Re: Pest and ordered choices

On Wednesday 06 July 2022 05:10:14 (+02:00), M Joel Dubinko wrote:


I’m probably miles behind the rest of you here, but I ran into an interesting problem trying to express the ixml grammar in Pest [1].


The | (vertical bar) operator in Pest is an ordered choice. It has an aspect of short-circuit evaluation, looking at each option left-to-right and upon finding a match, immediately succeeding out of the whole expression. This means that rules like:


        -term: factor;
               option;
               repeat0;
               repeat1.
If expressed as-is in Pest, like this:
        term = _{ factor | option | repeat0 | repeat1 }


Against a rule like the right-hand side of
        Ixml: s, prolog? s .


The ‘prolog' nonterminal will get picked up as a plain ‘factor’ every time, short-circuiting out the ‘option’ path (where the literal ‘?’ is referenced). I confirmed that changing the order of terms fixes this immediate issue, but there are more complicated instances of this in the grammar. Particularly between terminal and nonterminal (tmark and mark share prefixes).


This seems like it makes Pest unsuitable for this implementation, though I need to sleep on it before any final decisions.


Until we introduced the prolog, I think I'm right in saying that ixml had a 1 character lookahead. It is left-to-right, but in order to make it top-down (i.e. LL1, which I think Pest is a subset of), you have to know which character starts each alternative. All the alternatives of term begin with a factor, so to make it LL1, you'd have to refactor the grammar (sorry about that) to something like


 term: factor, ("?"; "*"; "+"; "++", sep; **, sep).


but then you'd get a different parse tree.
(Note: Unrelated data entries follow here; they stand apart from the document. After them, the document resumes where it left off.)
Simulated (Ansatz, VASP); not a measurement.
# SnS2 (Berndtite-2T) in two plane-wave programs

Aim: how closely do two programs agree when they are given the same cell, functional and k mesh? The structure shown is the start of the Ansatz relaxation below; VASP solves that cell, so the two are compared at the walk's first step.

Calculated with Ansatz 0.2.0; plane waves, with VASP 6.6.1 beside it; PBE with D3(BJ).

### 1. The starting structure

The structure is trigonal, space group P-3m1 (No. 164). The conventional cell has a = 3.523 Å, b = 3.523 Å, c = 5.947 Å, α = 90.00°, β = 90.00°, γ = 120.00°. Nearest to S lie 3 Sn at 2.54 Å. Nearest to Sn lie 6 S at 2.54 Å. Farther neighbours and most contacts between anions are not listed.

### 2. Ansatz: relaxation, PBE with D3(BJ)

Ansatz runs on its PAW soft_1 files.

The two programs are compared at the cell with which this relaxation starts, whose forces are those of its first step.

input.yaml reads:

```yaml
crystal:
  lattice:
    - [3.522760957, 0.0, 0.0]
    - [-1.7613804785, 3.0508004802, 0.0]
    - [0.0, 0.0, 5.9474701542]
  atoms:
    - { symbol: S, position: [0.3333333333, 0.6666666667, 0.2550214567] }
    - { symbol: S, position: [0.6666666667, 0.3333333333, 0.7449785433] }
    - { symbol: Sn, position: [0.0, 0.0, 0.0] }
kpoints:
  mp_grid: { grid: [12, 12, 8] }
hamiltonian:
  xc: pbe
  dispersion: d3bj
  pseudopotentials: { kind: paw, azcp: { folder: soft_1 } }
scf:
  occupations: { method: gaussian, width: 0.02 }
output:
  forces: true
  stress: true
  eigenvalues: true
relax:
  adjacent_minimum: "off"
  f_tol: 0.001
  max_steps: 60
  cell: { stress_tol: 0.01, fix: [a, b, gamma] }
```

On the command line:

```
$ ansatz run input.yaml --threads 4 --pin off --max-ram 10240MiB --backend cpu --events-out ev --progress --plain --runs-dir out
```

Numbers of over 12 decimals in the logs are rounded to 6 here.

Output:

We definitely took advantage of Earley-like parsing rules when designing ixml in order to generate a decent-looking XML parse-tree, and that then restricts the sort of parsing you can do. (I'm already regretting the prolog choice.)


Steven




[1] https://pest.rs
[2] https://pest.rs/book/grammars/syntax.html#ordered-choice

Received on Monday, 25 July 2022 17:08:44 UTC